Tuesday, May 20, 2014

Gergiev's letter to Munich Philharmonic's subscribers

"Music is the best bridge-builder!"

Valery Gergiev, under fire for his support of Vladimir Putin, has written a letter to the subscribers of the Munich Philharmonic, the orchestra which he will head from 2015/16.

The city authorities and the orchestra are concerned that Gergiev may no longer be tenable as the Munich Philharmonic's new chief conductor following comments in which he appeared to link homosexuality to child abuse and in which he supported Putin's annexation of Ukraine.

Gay groups have demonstrated and protested outside his concerts in cities such as New York and London.
And, given Munich's large and visible gay population, there has been speculation that he may not actually take up his new position next year.

Now, in a letter to subscribers, he lays out his position in greater detail than ever before.

Here is the full text. It is dated: Munich, May 2014.

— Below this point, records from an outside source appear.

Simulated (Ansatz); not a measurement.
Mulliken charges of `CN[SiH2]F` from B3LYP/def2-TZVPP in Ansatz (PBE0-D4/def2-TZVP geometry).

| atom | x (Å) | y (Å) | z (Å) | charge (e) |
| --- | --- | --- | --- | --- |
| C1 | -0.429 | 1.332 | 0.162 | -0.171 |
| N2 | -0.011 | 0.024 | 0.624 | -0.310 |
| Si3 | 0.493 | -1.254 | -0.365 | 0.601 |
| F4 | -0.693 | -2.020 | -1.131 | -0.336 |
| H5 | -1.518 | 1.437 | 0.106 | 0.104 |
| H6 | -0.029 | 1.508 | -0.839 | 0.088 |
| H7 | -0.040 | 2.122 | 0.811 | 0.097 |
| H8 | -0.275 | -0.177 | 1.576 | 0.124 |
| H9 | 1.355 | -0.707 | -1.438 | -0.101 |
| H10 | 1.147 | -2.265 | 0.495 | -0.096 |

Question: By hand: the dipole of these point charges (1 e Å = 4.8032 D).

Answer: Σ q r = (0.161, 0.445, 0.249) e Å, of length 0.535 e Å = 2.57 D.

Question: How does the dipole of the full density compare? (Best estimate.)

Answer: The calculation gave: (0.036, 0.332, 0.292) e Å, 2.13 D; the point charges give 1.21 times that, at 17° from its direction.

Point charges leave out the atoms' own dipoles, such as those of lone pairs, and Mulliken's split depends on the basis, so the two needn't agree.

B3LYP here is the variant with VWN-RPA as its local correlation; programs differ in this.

Dear subscribers and friends of the Munich Philharmonic,

The events in and around the Ukraine have been dominating the headlines over the last

few weeks, causing new rifts between East and West that are distressing to all of us. I,
personally, have also become the subject of accusations and controversial disputes. I
would like to take this opportunity to make a personal statement.
I am immensely proud of the fact that I have been appointed by the city of Munich to
head the Munich Philharmonic as Music Director in the 2015/16 season. Yet this
appointment means much more to me. In my opinion it is based on trust and on the
belief that, together, we can and must succeed in upholding this city’s unique musical
culture and to guide it into the future. I am fully aware of the magnitude of this task and
the responsibility associated with it and my future orchestra. Therefore, I shall do my
very best to ensure that our concerts are filled with unforgettable moments.

I am a musician and conductor. However, I am also a Russian citizen with close
connections to my native country. For nearly a quarter century I have been in charge of
the Mariinsky Theatre in St. Petersburg, one of the world’s most prestigious theatres,
home to the the Mariinsky Opera, Ballet and Orchestra. My range of musical activities
is not limited to this one post. I have been conducting music in the most important cities
around the world for many years and work together with many orchestras and musical
colleagues. Music is both my profession and my passion and I have devoted myself to it,
heart and soul, from a very early age. I also assumed responsibilities to ensure that the
cultural and musical tradition of St. Petersburg continues to blossom.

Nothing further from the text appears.